Courtesy of Pam Martens.
Hester Peirce, SEC Commissioner Nominee, Testifying at Her Senate Confirmation Hearing, March 15, 2016
Democrats sitting on the U.S. Senate Banking Committee at Tuesday’s confirmation hearing to take testimony from President Obama’s two nominees for the Securities and Exchange Commission (SEC) must have felt like they were having an out of body experience — listening to the human personification of billionaire Charles Koch’s money aping his Ayn Rand, anti-regulatory double-talk from a witness seat. What had to be particularly nauseating to them was that this nominee was sent to them by President Obama who ran as a Democrat on a platform of hope and change. While the political makeup of the SEC is prescribed by law, so that one of these two nominees had to be a Republican, why pick this particular Republican?
On October 20, 2015, President Obama announced that his nominee to fill a Republican seat on the SEC would be Hester Peirce, a Senior Research Fellow and Director of the Financial Markets Working Group at the Mercatus Center at George Mason University. According to SourceWatch, the Mercatus Center “was founded and is funded by the Koch Family Foundations.”
The Board of the Mercatus Center looks like a Koch brothers’ fan club. Charles Koch, Chairman and CEO of Koch Industries, sits on the Board as does Richard Fink, Executive Vice President of Koch Industries, a sprawling oil, lumber and commodities trading company that is majority owned by Charles and David Koch who each have a net worth currently estimated by Forbes at $42.3 billion.
Also on the Mercatus Board is Brian Hooks, President of the Charles Koch Foundation, and Manuel H. Johnson, a former professor at Koch-funded George Mason University where he held the Koch Chair in International Economics.

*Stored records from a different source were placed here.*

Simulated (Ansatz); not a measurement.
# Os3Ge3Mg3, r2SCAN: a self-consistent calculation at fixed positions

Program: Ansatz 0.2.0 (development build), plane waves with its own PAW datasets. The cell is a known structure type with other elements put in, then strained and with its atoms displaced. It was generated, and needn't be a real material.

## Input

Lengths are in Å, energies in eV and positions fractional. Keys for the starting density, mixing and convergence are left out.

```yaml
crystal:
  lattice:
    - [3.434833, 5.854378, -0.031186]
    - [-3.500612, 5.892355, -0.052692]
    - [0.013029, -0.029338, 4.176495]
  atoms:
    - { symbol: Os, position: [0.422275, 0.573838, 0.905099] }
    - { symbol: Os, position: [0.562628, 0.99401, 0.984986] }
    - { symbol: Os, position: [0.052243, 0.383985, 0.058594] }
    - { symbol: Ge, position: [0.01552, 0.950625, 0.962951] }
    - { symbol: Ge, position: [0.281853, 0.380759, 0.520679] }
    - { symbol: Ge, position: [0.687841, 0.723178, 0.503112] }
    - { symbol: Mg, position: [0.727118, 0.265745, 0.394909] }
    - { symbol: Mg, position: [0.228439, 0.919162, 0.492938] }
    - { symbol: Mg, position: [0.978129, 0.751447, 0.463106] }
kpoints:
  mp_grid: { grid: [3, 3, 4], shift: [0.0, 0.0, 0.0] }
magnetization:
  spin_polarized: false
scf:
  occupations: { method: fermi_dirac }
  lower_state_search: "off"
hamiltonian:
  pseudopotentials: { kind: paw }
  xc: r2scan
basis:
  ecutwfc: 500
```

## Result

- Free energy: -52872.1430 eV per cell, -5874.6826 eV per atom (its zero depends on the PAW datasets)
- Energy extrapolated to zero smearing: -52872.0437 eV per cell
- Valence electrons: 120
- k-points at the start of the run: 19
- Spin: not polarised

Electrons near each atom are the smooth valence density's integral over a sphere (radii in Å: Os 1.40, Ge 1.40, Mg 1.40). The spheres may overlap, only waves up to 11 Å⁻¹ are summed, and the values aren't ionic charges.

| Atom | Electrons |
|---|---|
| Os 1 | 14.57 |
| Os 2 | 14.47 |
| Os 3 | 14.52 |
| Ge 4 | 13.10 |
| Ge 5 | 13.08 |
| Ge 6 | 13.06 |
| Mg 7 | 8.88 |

Peirce has repeatedly testified before Congress in an effort to neuter the Dodd-Frank financial reform legislation and the Consumer Financial Protection Bureau (CFPB). The CFPB looks out for the little guy in areas such as credit card abuses and student loan rip-offs. It is universally hated by Wall Street predators. In testimony before a House Committee on May 21, 2014, Peirce suggested making the CFPB’s budget subject to the “congressional appropriations process” which would effectively allow its budget to be neutered by Wall Street sycophants in Congress. She also recommended replacing its Director, Richard Cordray (who has apparently shown too much independent thinking) “with a bipartisan commission.”